China claims sovereignty over roughly 62% of the South China Sea (SCS) as delineated by a nine-dash line first published on a Chinese map in 1947.
Taiwan makes the same claim which was reiterated by its former leader Chiang Kai-shek in 1943 when he governed China as a whole. China says that its maritime activity and administrative control of most of the SCS goes back to the Han dynasty.
But the Permanent Court of Arbitration (PCA) in 2016 could not find any legal basis for that. This Court interprets the application of the United Nations Convention on the Law of the Sea (UNCLOS) which China and most other nations ratified, but not the USA.
Conflicting claims
It seems China has never defined what it exactly means by its “sovereignty” over the SCS. But its statements suggest that it (a) means more than what UNCLOS accords to an exclusive economic zone (EEZ) which is within the 200 nautical miles of a nation’s coastline, yet (b) falls short of the full rights ascribed to a territorial sea (TS) which is within 12 nautical miles of a nation’s coastline.
The nine-dash line definitely overlaps the EEZs of several South East Asian nations (Philippines, Vietnam, Malaysia and Brunei), but it’s uncertain whether it infringes the TSs of these nations because China has never clarified that.
Note also that the SCS sovereignty claims of the Philippines, Vietnam, Malaysia, and Brunei also extend well beyond their EZZs recognised by UNCLOS.
An EEZ gives a nation exclusive rights to exploit the natural resources of the waters, seabed and subsoil but it does not give it exclusive right to controlling navigation and overflight of the sea or the laying of submarine cables and pipes in accordance its national laws. A TS gives a nation the right to completely control what happens within it.
Stranded ship
The Philippines stranded an obsolete war ship on the Second Thomas Shoal in 1999 to assert sovereignty over this submerged sandbank in response to China’s occupation of the Mischief Shoal in 1994. Both shoals are within the Philippines’ EEZ and China’s nine dash line but not within the Philippines’ TS.
The UNCLOS gives the Philippines the right to sovereignty over the South Thomas Shoal because it is a natural resource within its EEZ.
China’s claim seems to be based on its nine-dash line having existed before UNCLOS (to which China is a signatory) came into effect in 1994.
The PCA rejects that because UNCLOS was designed to override all previous national unilateral claims to seas.
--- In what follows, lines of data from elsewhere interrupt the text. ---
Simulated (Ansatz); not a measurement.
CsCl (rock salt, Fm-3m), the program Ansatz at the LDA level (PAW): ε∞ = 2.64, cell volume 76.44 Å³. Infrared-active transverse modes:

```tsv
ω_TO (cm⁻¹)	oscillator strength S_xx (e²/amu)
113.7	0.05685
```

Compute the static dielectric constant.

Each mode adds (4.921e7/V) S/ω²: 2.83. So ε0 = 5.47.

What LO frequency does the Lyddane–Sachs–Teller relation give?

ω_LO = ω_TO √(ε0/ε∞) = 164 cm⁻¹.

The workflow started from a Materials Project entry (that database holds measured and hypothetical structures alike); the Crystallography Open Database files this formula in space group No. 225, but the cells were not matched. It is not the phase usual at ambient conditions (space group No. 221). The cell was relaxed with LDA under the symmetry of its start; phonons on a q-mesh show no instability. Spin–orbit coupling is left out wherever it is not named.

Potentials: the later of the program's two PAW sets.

China asserts that its military bases in the SCS are part of its territory and so the 12 nautical miles around them are part of its TS. The US disputes China owns these artificial land masses so continues to sail its navy within their 12 nautical miles to assert a right to freedom of navigation of these seas.
War trap
To date the view has been that a conflict over Taiwan is most likely to start a war between America and China.
But the escalating dispute over the South Thomas Shoal could precipitate a war much sooner between the US and China if the Philippines invokes its defence treaty with America.
The risk for China is that Vietnam, Malaysia and Brunei would side with the Philippines in such a conflict because of their disputes with China over the nine-dash line overlapping their own EEZs and possibly their TSs.
China needs to be careful not to provoke ASEAN to take sides. That requires resolving its maritime disputes with the Philippines, Vietnam, Malaysia, and Brunei as soon as possible since these negotiations have dragged on too long.
Otherwise, America will exploit any conflict to try to rope in more allies to confront China both militarily and economically, a trap China must avoid.
Australia should stay out of these disputes because it does not have a maritime border disagreement with China and in any case lacks the military capacity to combat China’s navy and airforce. And if it joined America in a showdown with China it risks being attacked since it would be the weak link in such a fight.